This opinion will be unpublished and
may not be cited except as provided by
Minn. Stat. § 480A.08, subd. 3 (1998).


Dawn Nemechek, et al.,

State Farm Fire and Casualty Company,


City of Byron,

Filed December 14, 1999
Harten, Judge

Olmsted County District Court
File No. C0-98-1934

William L. French, 627 Woodhaven Court Northeast, P.O. Box 6323, Rochester, MN 55903-6323 (for appellants)

James G. Golembeck, Allison Cavanaugh Swanson, Jardine, Logan & O’Brien, P.L.L.P., 2100 Piper Jaffray Plaza, 444 Cedar Street, St. Paul, MN 55101-2160 (for respondent)

Considered and decided by Amundson, Presiding Judge, Kalitowski, Judge, and Harten, Judge.

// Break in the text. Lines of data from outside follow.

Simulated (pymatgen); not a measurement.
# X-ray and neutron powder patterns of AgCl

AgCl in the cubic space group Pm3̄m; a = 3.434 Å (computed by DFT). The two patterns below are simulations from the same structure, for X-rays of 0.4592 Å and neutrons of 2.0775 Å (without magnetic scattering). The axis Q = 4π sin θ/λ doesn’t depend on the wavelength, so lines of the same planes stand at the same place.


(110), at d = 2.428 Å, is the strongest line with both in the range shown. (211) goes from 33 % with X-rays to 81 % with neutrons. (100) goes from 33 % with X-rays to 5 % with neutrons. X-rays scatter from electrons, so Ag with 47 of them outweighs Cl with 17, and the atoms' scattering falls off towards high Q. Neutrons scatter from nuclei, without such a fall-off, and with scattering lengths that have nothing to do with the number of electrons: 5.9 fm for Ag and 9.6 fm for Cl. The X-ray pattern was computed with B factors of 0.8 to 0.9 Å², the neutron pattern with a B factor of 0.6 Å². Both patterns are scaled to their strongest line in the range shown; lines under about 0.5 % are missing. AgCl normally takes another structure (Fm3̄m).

U N P U B L I S H E D   O P I N I O N


Appellants, homeowners, brought this action against respondent City after sewage backed up into their home. The district court granted City summary judgment because more than ten years had elapsed since construction of the municipal sewer system. Because the statute of limitations entitles City to summary judgment, we affirm.


In the 1970’s respondent City of Byron completed storm and sanitary sewer systems in the vicinity of the home of appellants Dawn and Timothy Nemechek. After a September 1986 storm, sewage backed up into four or five homes. Appellants, unaware of the backup, purchased one of those homes in 1993. After a five-inch rainfall in June 1996, sewage backed up into appellants’ home.

Appellants brought this action in June 1998. Respondent successfully moved for summary judgment, arguing that the ten-year statute of limitation pursuant to Minn. Stat. § 541.051(1)(a) precluded the action. Appellants challenge that judgment.[1]


The applicability and construction of statutes of limitations are questions of law which this court reviews de novo. Benigni v. County of St. Louis, 585 N.W.2d 51, 54 (Minn. 1998). Minn. Stat. § 541.051, subd. 1 (1996), provides:

[N]o action by any person in contract, tort or otherwise to recover damages for any injury to property, real or personal, or for bodily injury or wrongful death, arising out of the defective and unsafe condition of an improvement to real property, * * * shall be brought against any person performing or furnishing the design, planning, supervision, materials or observation of construction or construction of the improvement to real property or against the owner of the real property more than two years after discovery of the injury * * * nor, in any event shall such a cause of action accrue more than ten years after substantial completion of the construction.

The supreme court has determined that storm sewers are improvements to real property within the meaning of the statute. See, e.g., Capitol Supply Co. v. City of St. Paul, 316 N.W.2d 554 (Minn. 1982).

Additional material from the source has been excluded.